Does anyone fancy an EU taxpayer-funded trip to sample some Belgian waffles?

An interesting story grabbed our attention this morning, namely that MEPs have been spending millions of taxpayer pounds on “study trips” to Brussels and Strasbourg for their party activists. These trips, which are eligible for generous EU subsidies, feature in a rather harrowing recent review of the European Parliament’s £1.3 billion-a-year spending by its Committee on Budgetary Control.

Amazingly these subsidies don’t require receipts, so there’s little accountability of where the EU taxpayers' cash has actually disappeared to. The condition for these trips, for which travel and accommodation can be reclaimed, is that participants spend a mere 90 minutes at the European Parliament, leaving them the remaining time to explore the delights of Belgian beer and the Grand Place.

According to the report in the Daily Mail this morning, thirty British MEPs claimed for these trips in the first seven months after they were elected in May 2014 – at a total cost of £149,324 for 863 visitors, which works out at just over £173 per person. This, along with other questionable spending choices highlighted by the Committee, has been condemned by auditors as risking the reputation of the Parliament, especially due to the lack of a paper trail when it comes to reclaiming the funds.

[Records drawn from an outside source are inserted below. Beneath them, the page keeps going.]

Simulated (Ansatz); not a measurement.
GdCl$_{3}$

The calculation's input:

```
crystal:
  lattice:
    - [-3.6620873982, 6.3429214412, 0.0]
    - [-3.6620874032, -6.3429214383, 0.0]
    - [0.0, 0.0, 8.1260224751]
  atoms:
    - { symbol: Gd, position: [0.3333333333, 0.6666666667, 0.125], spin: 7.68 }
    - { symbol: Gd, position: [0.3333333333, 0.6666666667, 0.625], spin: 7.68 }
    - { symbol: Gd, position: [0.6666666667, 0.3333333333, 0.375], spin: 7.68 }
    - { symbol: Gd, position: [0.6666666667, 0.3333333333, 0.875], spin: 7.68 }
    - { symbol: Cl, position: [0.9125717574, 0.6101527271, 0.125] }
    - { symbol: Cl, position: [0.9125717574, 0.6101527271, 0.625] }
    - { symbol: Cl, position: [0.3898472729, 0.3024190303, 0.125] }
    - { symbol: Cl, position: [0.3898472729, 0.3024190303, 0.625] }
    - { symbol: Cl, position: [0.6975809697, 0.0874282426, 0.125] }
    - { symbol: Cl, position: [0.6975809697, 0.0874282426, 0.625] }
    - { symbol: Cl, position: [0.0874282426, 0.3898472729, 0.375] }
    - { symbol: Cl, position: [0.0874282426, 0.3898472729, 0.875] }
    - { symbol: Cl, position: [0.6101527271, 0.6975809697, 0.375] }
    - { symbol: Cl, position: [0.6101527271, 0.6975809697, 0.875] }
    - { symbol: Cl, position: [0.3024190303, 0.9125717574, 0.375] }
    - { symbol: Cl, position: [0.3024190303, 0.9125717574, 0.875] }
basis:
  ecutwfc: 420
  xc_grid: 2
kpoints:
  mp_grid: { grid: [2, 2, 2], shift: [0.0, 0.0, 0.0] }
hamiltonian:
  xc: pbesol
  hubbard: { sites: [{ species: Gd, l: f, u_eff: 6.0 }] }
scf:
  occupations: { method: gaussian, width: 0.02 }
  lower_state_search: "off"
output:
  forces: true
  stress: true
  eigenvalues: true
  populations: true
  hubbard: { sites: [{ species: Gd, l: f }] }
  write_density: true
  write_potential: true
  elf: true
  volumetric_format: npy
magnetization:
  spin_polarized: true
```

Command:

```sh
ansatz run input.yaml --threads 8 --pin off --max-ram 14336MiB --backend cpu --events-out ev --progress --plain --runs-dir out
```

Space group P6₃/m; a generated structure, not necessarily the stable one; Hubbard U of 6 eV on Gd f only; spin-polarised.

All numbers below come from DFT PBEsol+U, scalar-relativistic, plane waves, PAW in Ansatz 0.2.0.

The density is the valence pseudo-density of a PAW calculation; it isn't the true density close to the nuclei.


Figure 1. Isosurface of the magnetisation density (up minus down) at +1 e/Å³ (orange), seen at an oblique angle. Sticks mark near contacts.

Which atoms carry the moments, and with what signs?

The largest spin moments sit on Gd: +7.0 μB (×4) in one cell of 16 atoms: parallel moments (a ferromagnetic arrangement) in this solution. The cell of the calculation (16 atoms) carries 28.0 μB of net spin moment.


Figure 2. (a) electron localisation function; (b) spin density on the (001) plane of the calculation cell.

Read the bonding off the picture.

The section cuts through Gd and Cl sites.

Meanwhile in the European Parliament MEPs have been complaining about the lack of mineral water in their meeting rooms and spending over £700,000 on an awards ceremony celebrating pro-EU films. It really does beggar belief, and it’s about time MEPs learned that the money we hand over doesn’t grow on trees; it’s taken out of the pockets of taxpayers across Europe who expect it to be spent reasonably, sensibly and proportionally, not on whimsical cross-European jollies for party faithfuls and friends.